Periodic Reporting for period 2 - NEXTGenIO (Next Generation I/O for Exascale)
Période du rapport: 2017-10-01 au 2019-09-30
One of the major roadblocks to achieving this goal is the I/O bottleneck. Current systems are capable of processing data quickly, but speeds are limited by how fast the system is able to read and write data. This represents a significant loss of time and energy in the system. Being able to widen, and ultimately eliminate, this bottleneck would majorly increase the performance and efficiency of HPC systems.
NEXTGenIO has made great strides towards solving the problem by bridging the gap between memory and storage using Intel's revolutionary new Optane DC Persistent Memory, which sits between conventional memory and disk storage. NEXTGenIO has designed the hardware and software to exploit the new memory technology, and has built a system with 100x faster I/O than current HPC systems, a significant step towards Exascale computation.
The advances that Optane DC Persistent Memory and NEXTGenIO represent are transformational across the computing sector.

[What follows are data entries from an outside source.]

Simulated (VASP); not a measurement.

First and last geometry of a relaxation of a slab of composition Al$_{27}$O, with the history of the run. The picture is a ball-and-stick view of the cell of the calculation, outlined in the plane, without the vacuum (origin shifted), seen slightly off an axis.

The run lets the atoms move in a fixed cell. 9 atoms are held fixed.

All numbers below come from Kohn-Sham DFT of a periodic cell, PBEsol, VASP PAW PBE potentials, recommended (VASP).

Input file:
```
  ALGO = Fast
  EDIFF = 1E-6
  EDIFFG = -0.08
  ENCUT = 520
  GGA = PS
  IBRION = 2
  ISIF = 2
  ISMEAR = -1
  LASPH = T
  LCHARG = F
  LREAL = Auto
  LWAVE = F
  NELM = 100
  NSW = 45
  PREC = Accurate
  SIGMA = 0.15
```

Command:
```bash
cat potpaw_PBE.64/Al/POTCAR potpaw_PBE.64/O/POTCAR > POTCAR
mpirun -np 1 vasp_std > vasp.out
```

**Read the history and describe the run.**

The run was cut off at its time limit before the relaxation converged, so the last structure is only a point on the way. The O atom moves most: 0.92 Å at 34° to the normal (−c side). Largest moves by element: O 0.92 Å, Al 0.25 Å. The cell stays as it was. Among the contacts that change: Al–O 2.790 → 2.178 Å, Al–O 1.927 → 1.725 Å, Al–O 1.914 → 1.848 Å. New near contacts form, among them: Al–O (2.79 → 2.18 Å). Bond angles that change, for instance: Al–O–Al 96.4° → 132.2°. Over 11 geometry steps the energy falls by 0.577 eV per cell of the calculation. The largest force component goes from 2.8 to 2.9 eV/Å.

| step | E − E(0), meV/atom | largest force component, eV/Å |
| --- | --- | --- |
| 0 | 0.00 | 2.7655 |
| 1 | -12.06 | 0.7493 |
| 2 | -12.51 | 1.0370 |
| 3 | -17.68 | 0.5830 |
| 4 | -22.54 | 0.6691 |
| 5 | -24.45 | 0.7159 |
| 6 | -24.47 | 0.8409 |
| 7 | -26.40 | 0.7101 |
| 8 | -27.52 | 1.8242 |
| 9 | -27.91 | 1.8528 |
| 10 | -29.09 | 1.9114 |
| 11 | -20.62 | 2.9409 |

1. “Hardware platform prototype: a new prototype HPC hardware platform will developed by Fujitsu utilising the latest NVDIMM and processor technology from Intel. There are many different ways of utilising this fascinating technology in computing systems. It is therefore our intention that the prototype hardware be of value not just in high-end HPC systems but also for general data centre usage. Demonstrating the prototype’s broad applicability is therefore a key objective.”
The NEXTGenIO hardware architecture was produced from a detailed requirement capture process in WP2, during the first half of the project. Following these requirements, the hardware platform was then built as part of WP6 and delivered to EPCC’s data centre in March 2019. The platform was used for in-depth testing of the co-design applications and systemware in order to demonstrate the broad applicability of the technology.
2. “Exascale I/O investigation: as the NDIMM technology is new, the project will investigate different methods of utilising its functionality to support the most efficient I/O performance in HPC and data centre environments. This technology will be truly transformative in terms of HPC workloads. Understanding how best to utilise it is a key research objective of the project.”
Investigations were done into the different modes in which the NVDIMMs can operate and the different options for their usage, e.g. direct access using fsdax and PMDK, distributed file systems, object stores or as an extended memory hierarchy. The prototype was set up in a “mixed” setup, with 1TB in Memory mode and 2TB in App Direct mode – this allows for the most efficient use of the platform overall, enabling the majority of workloads to run with only minor (SLURM supported) reconfiguration of the compute nodes. The performance of the different approaches has been tested and have been reported in the final project deliverables, in particular those from WPs 5, 6 and 7.
3. “Systemware development: the software components that will support the use of the NVDIMM technology by applications, the operating system, and the debugging and performance tools will be developed. This will include I/O libraries, new energy and data aware schedulers, enhancements to programming model libraries, and tools development. The architectural design decisions will be taken using the results of the Exascale I/O investigation and the co-design process. Producing the necessary software to enable Exascale application execution on the hardware platform is therefore a key objective.”
The project developed a systemware stack to support the seamless use of the NVRAM by applications. The SLURM scheduler was extended to be aware of the new memory/storage layer, to be able to schedule complex workflows and to make decisions on resource management that improve the efficiency of the system. A data scheduler was developer to transparently move data to and from the compute nodes. The PyCOMPSs programming model and dataClay object store were both enhanced to work with NVRAM. The profiling and debugging tools were also extended to support performance analysis on the new hardware.
4. “Application co-design: any new I/O platforms need to meet the needs of today’s highly parallel applications as these will be tomorrow’s Exascale applications. Understanding individual applications’ I/O profiles and typical I/O workloads on shared systems running multiple different applications is key to ensuring the decisions we make in hardware design and the I/O models we investigate will be relevant to the real world. The use of co-design to inform these choices is a therefore a key objective of this project.”
Co-design has been a continued strong focus throughput the project, and usage scenarios/usage requirements have driven the architecture specifications for the hardware and the software stack. A key design requirement for the systemware in particular was the need for applications to be able to benefit from the NEXTGenIO platform without requiring any changes to be made to the applications themselves. The development of the Kronos workload generator and simulator helped evaluate the architectures across multiple different workload types and to a large scale. Kronos is able to produce a wide range of synthetic workloads that represent different compute and I/O requirements and execute those with varying configurations in order to assess the impact of NVRAM on performance.
In summary, the NEXTGenIO project has firmly met all the objectives that were set out in the DoA and has exceeded expectations in terms of the overall results achieved in terms of performance and usability.